Tuesday, January 03, 2012




















Just a few hours flight, an initial sputtering, popgun start to my Japanese speaking revival at the Japan Rail office, then we were whisked away on the steel gliding luxury of the shinkansen bullet train to Japan’s ancient capital of Kyoto. Whisper quiet, cushion soft yet hyperspeed all combined to see us deposited efficiently in a vaguely familiar station 22 years after I’d last left its platforms. A surreal and wonderful journey was about to begin.

It seemed crazy to us, as we sat on this train, that we hadn’t taken advantage of Japan’s proximity in our 10 plus years here in Taiwan. I think we’d just become very complacent: it was “just there” and we could visit “any time”….problem was, we hadn’t! We were to make up for lost time and discover and re-discover respectively just what a beautiful and magical place Japan truly is.
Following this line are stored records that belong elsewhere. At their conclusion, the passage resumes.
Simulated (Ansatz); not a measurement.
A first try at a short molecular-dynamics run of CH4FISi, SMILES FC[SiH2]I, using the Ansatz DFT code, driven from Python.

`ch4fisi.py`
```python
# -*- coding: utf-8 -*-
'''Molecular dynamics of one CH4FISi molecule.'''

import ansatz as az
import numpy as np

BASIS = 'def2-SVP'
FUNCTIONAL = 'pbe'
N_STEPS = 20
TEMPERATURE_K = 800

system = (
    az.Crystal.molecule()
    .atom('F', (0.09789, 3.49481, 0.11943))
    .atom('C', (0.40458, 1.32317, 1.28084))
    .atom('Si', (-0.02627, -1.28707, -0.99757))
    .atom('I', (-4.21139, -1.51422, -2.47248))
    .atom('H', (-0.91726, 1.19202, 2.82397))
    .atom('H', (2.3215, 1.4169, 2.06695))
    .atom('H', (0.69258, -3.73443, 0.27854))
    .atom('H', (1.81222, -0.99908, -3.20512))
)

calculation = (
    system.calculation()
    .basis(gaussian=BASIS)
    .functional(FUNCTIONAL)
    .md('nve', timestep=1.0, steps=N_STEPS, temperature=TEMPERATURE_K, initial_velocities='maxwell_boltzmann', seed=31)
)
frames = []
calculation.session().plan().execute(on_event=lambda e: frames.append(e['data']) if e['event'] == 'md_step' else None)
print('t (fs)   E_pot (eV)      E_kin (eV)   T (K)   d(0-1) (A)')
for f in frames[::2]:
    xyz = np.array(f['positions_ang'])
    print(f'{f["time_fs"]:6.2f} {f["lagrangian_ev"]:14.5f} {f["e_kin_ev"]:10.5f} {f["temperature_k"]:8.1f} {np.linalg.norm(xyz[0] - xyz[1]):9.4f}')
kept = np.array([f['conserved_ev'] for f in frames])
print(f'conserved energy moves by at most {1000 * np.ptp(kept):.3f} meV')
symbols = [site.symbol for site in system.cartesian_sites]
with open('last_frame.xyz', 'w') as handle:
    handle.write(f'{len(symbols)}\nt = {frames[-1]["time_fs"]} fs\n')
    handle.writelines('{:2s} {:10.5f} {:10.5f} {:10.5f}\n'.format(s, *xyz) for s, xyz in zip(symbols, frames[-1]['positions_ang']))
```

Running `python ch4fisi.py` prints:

We had booked a small traditional house for our week’s stay and it proved to be a gem, tucked away like a little jewelry box in the back of a drawer, nestling amongst the wooden houses in the back lanes of the traditional Geisha and Maiko district of Gion. We could hear the clip of Geta clad feet on the street outside and occasionally caught a glimpse of Kimono bound and white makeup masked beauties as they whisked and fluttered their way to their next assignment down tiny lamp-lit lanes. The house was tatami matted in each room, had a tiny functional kitchen, bathroom and laundry as well as a beautiful bedroom and sitting room. Low table, zabuton cushions on the tatami and traditional floor futon for bedding and we were really in traditional Japan. It was eerily similar to the farmhouse I lived in over 25 years ago, just a miniature version of same.

We were in the heart of the city and our initial forays to temples, shrines and points of interest were on foot to spots in our general area. Kodaiji and Kyomizudera were great entrees to the majesty of feudal Japan, dripping with history and wonder. The aesthetic poise of these areas is so simple and beautiful: there is real class and artistic merit in all the spare, but of so carefully crafted architecture, of buildings and gardens alike. We were to be struck by this aesthetic again and again and again in our travels and constantly (perhaps unkindly!) compared it to the almost opposite sense of beauty which we see here in Taiwan!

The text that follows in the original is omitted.